Neural_machine_translation_with_attention_v4a //Why is alphas calculated by axis=1?

Hey there,

In the homework, we see this to get the alphas for the attention that Y-t will pay for A-t of source, only wondering here about axis=1.

activator = Activation(sftm, name='attention_weights') # We are using a custom softmax(axis = 1) loaded in this notebook

Actually it is tf.nn.softmax( logits, axis=1 ), but
why :man_shrugging: on axis 1 , as I know axis 1 means the timesteps refered by Tx (If I am wrong, just correct me).

Hi @Chris.X ,

axis: Integer, axis along which the softmax normalization is applied

So when axis =1, it means the normalization is applied on the column axis.

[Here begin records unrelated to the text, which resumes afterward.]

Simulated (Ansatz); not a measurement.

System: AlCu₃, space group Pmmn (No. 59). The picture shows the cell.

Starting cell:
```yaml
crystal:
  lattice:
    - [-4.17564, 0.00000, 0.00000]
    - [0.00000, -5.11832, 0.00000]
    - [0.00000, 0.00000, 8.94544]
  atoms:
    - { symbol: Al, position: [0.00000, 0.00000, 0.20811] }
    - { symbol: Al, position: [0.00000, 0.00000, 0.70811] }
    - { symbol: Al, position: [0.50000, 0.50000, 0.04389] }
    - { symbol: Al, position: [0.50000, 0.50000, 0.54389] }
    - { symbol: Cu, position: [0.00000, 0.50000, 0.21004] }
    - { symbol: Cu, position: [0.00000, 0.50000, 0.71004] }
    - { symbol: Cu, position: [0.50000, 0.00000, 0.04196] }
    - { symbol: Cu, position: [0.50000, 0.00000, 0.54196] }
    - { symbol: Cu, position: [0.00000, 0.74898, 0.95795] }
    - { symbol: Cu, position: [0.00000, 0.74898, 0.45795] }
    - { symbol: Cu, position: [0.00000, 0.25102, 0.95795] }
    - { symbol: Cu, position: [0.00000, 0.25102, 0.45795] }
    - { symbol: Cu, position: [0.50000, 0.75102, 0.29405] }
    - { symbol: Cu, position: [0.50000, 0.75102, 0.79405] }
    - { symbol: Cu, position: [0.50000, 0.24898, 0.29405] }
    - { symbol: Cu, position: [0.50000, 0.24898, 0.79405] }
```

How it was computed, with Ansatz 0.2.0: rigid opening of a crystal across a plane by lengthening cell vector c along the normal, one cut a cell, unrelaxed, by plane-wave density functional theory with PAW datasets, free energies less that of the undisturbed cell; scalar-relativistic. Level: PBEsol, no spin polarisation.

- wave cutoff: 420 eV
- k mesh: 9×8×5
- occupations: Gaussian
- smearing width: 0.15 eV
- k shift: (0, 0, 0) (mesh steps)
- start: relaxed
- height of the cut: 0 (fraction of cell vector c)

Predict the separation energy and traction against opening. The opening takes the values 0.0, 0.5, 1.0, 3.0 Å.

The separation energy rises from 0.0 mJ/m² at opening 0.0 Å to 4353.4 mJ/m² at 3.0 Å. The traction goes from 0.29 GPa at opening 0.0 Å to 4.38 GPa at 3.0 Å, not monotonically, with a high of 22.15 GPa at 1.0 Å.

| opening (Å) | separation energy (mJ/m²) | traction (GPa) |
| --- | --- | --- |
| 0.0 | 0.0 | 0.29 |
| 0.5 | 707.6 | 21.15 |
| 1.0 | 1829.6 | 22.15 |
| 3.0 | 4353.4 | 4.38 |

Why must be 1 not -1 here or must the softmax be applied on column? @Kic

Hi @Chris.X ,

This softmax() function is a custom built utility function, implemented with Keras. You can find it in nmt.utilits.py. Just click file->open on the top menu bar of your Jupyter notebook.

This softmax() function has two input parameters, axis is one of them. Axis is an integer specifying which axis the normalization is to applied. In this particular case, axis is set to 1 for column. If it is set to 0, the normalization will be applied to the rows.

Thanks,

BTW I find that using build-in function to do this is much more efficiently. :wink:

def softmax(logits):
    return tf.nn.softmax( logits, axis=1 )

activator = Activation(softmax, name='attention_weights')

Hi @Chris,

One of the beautiful things about software development is the creativity of the designer. I am sure you would agree with me here.

1 Like